Review by Elizabeth Lopatto

Jan. 8 (Bloomberg) -- Michael Pollan's ``In Defense of Food: An Eater's Manifesto'' is two-thirds of a good book.

The best-selling author of ``The Omnivore's Dilemma'' is back, detailing the way politicians, scientists and lobbyists have created the modern Western diet. For those who enjoyed ``Omnivore,'' the first sections of this book are a must-read.

Scientists today are missing the broccoli for the vitamins, according to Pollan. What he calls ``nutritionism'' has shifted the emphasis from whole foods to individual vitamins, making it difficult for the average person to figure out what to eat.

Pollan also writes about the trends in ``good'' and ``bad'' foods, which have shifted so much in the last 50 years that everyone's confused, scientists and lawmakers included. Margarine, once thought to be healthier than butter because it didn't contain cholesterol, turned out to feature trans-fat. Of course, once trans-fat became a bugaboo, margarine was reformulated without it.

This approach to nutrition has benefited anyone who wants to manufacture food instead of growing it. One need only remember low-carb bread to see the point.

Which brings us to Pollan's other major complaint: The nutrition claims on food packages are just confusing. In the first half of the 20th century, anything that resembled a traditional food such as eggs, cheese or milk had to say ``imitation'' on its packaging. The Food and Drug Administration threw out this rule in 1973.

FDA Endorsements

Since then, endorsements approved by the FDA have ranged from puzzling to ridiculous. Frito-Lay is allowed to claim its chips are healthy because they're fried in polyunsaturated fats, and eating them might make a snacker too full to eat saturated fats.
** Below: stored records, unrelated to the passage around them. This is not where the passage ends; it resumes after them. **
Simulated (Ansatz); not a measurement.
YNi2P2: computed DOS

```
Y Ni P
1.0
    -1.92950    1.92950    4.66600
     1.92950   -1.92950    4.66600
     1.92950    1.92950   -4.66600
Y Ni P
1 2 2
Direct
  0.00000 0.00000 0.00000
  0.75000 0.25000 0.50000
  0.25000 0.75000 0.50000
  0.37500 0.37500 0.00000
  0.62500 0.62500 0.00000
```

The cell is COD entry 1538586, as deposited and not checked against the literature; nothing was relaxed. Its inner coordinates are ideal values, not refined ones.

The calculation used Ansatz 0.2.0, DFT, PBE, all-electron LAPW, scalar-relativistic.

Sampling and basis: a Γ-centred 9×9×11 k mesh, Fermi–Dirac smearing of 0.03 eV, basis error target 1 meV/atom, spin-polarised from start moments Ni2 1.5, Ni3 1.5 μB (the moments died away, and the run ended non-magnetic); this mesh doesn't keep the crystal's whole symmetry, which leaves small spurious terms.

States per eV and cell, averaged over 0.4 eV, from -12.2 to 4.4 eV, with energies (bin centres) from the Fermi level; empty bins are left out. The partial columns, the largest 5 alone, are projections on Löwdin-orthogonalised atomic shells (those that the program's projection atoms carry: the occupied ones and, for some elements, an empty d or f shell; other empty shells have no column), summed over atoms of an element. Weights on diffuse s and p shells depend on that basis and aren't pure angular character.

This is not the only moment in the book when the government looks ham-handed. One passage, in particular, should chill any reader: Selling lots of calories very cheaply ``has been official U.S. government policy since the mid-'70s.'' Pollan goes on to note that since 1980, American farmers have produced 600 more calories per person per day -- and most of those are empty calories, supplying ``lots of energy but very little of anything else.''

The last third of the book is devoted to Pollan's suggestions for eating well, and they're reminiscent of the farmer who goes off the grid in ``Omnivore's Dilemma'': Following them would be perfectly fine for an individual, but they don't address the larger political problems. It's almost as though the end of the book were written by someone who hadn't read the beginning.

Eat Good Food

It isn't that Pollan's tips are bad, if you can afford them: Shop at the farmer's market, freeze fresh food in season, avoid eating anything with chemicals you can't pronounce. But it's disappointing that Pollan's suggestions don't include more public policy. Though he frequently ridicules the FDA's endorsement labels, for instance, he doesn't suggest that they be eliminated. Nor does he urge Congress to repeal the farm legislation that led to the increase in cheap calories.

The upshot of the book, in short, is that good food is expensive. This is fine for Pollan's New York Times demographic, but what of everyone else? The mother working two jobs, the broke grad student, the elderly: They are supposed to eat well by getting the money from where, exactly?

I suspect that after the success of ``Omnivore's Dilemma,'' Pollan's publisher was eager for a follow-up, leaving him too little time to think about broader ways to change Western food culture. This is a shame, because his history of nutritionism is a thoughtful examination of how little we really know about what we eat. The last section of the book, though, is a profound disappointment.

``In Defense of Food'' is published by Penguin Press (244 pages, $21.95). The author will be reading tonight at the 92nd Street Y in Manhattan, and his tour continues in cities including Louisville, Kentucky; Cincinnati; Milwaukee; Santa Barbara and San Francisco, California; and Portland, Oregon.

(Elizabeth Lopatto is a reporter for Bloomberg News. The opinions expressed are her own.)